Create some ice art.
With overnight temperatures below freezing in most of the US, it’s the perfect time to make some impermanent art. Fill a rum cake pan with water, evergreens and cranberries and leave it outside to freeze. When it’s rock solid, place a candle in the center hole, light it and leave it on your front porch to welcome guests in from the cold during your holiday get together.
Make hot cocoa from scratch.
There is nothing more heartwarming than a piping hot cup of real, homemade hot chocolate. Invite over some friends or gather your family to enjoy an evening in your living room around this delicious treat.
Start an indoor winter project.
The weeks and months following Yule are the coldest of the year.
They bring us closer to the hearth and the home, making it the perfect time to turn inwards and begin projects of deep reflection.
Try starting an indoor project that you plan to carry through to the spring, like making a quilt or learning to knit.
Need some more ideas? Check out 10 Winter Crafts for Witches.
Build a Yule fire.
Yule is most often associated with the Yule log, but you can also “season” a fire with traditional Yule herbs. Toss in a handful of cedar, a sprig of rosemary and a few pinches of frankincense to warm the house with the spirit of the season.
Buy a potted evergreen.
Adorn it with traditional Yule decorations. Have everyone in the house write a holiday wish for the coming year on a piece of paper and bury the wishes in the root ball. When the holiday season is over, plant it in your yard as a reminder of hope and happiness throughout the year.
Donate your time to a local charity or homeless shelter.
People are always lamenting the expense of the holiday season and its focus on materialism, but the true spirit of Yule is the giving of love and light to those around us. Nothing brings us closer to our spirits than service to our communities. In the cold weather months, there is an abundance of ways to give to those in need. Find one.
Make a natural wreath for the door.
Bundle up and go for a walk to gather evergreens like cedar branches from a nearby forest. Use only items found in nature, like pine cones or uniquely shaped pieces of wood, to decorate it.
Bake something for the neighbors.
Yule is the perfect time to connect to your community and nothing brings people together like rich, sugary, forbidden foods! Make something that includes seasonal spices such as cinnamon, ginger and nutmeg.
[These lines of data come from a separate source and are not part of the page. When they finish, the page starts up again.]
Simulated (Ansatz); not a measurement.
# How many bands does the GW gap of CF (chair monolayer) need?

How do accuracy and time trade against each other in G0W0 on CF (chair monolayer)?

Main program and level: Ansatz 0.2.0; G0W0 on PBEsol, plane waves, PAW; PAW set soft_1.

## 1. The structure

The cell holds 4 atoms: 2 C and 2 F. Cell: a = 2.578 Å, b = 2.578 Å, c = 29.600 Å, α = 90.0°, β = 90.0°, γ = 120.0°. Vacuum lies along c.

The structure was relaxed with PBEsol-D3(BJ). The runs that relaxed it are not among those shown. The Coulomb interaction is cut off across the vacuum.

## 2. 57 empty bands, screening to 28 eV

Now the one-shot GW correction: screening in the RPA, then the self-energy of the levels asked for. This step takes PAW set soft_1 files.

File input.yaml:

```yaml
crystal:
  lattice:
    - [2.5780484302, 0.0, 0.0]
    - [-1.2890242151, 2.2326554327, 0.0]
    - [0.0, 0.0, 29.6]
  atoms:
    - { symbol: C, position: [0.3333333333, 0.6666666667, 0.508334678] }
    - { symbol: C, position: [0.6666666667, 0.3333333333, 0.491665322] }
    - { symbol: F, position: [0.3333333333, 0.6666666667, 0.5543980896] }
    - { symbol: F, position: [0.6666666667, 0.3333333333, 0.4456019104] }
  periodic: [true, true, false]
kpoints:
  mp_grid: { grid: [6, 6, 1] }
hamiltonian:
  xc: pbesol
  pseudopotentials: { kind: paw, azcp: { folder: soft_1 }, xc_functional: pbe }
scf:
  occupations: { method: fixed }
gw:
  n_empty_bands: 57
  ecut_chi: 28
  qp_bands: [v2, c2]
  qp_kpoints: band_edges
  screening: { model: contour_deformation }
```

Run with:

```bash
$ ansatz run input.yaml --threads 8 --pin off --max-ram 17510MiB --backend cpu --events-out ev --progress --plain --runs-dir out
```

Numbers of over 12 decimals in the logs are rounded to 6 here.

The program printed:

Make your own witch balls.
You may have noticed this time of year, the craft stores carry these clear Christmas balls that you can open and put stuff in. These are the perfect vehicle for making witch balls.
Gather the kids and tell the story of the Oak King and the Holly King.
This classic tale is, of course, central to the Celtic Yule festivities. Make it part of your tradition! Have everyone in a circle cuddle up with some blankets and your homemade cocoa, and have the most theatrical person in your circle (you know the one) tell this story with imagination and flare.